Dissertations, Theses, and Capstone Projects

Date of Degree

9-2021

Document Type

Dissertation

Degree Name

Ph.D.

Program

English

Advisor

Alan Vardy

Committee Members

Joan Richardson

Alexander Schlutz

Subject Categories

Literature in English, British Isles | Literature in English, North America

Keywords

ecocriticism, affect studies, environmental humanities, affective ecocriticism

Abstract

Unthinkable Conditions bridges two literary periods and two theoretical modes in order to illustrate important parallels between historical periods and the writers who attempted to approach the changing environmental conditions of their respective eras. Each chapter names and theorizes a unique form of feeling which then serves as a framework for eco-affective analysis, drawing from existing studies in the environmental humanities and in studies of affect in order to construct a hybrid theoretical model which more fully accounts for the work of the writer treated in each chapter. The central claim of this dissertation is that vital affective innovations accompany changing environmental and atmospheric conditions, that such innovations are developed and recorded in the work of poets and speculative writers, and that placing these disparate historical and literary modes alongside each other in a single study offers a means of deepening our understanding and reinvigorating our analysis of each.

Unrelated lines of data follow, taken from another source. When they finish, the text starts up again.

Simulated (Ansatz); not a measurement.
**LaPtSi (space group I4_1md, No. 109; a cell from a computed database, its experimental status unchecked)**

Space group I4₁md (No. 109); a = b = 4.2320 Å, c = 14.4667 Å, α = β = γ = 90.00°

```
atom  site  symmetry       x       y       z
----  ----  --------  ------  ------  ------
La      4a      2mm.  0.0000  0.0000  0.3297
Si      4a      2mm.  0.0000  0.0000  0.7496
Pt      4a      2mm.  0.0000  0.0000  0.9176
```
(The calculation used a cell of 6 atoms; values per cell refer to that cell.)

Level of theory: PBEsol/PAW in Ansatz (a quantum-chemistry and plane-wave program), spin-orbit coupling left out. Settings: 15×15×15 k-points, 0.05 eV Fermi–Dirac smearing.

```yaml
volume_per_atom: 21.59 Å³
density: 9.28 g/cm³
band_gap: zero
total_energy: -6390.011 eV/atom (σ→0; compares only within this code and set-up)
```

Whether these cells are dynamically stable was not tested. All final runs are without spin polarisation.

The conditions in which both William and Dorothy Wordsworth, John Clare, Ursula K. Le Guin, Octavia E. Butler, and M. NourbeSe Philip each attempt to write are dominated by a growing awareness of the disastrous impact of human intervention on their world. Each writer’s work responds directly to the shocks, upheavals, and transformations that resulted from such interventions, and each one attempts to account for the adjustments, responses, and even (sometimes) recoveries they make available. In their deep and unflinching engagements with the unforeseen structures of feeling which arise amid irreparable loss of place and, possibly, of planet, the literature treated in this project attempts to account for the complex interconnectivity of mind and world, and to examine how these multi-faceted and hybrid forms of feeling might reassemble, over time, into affective orientations which might withstand subsequent shocks and upheavals.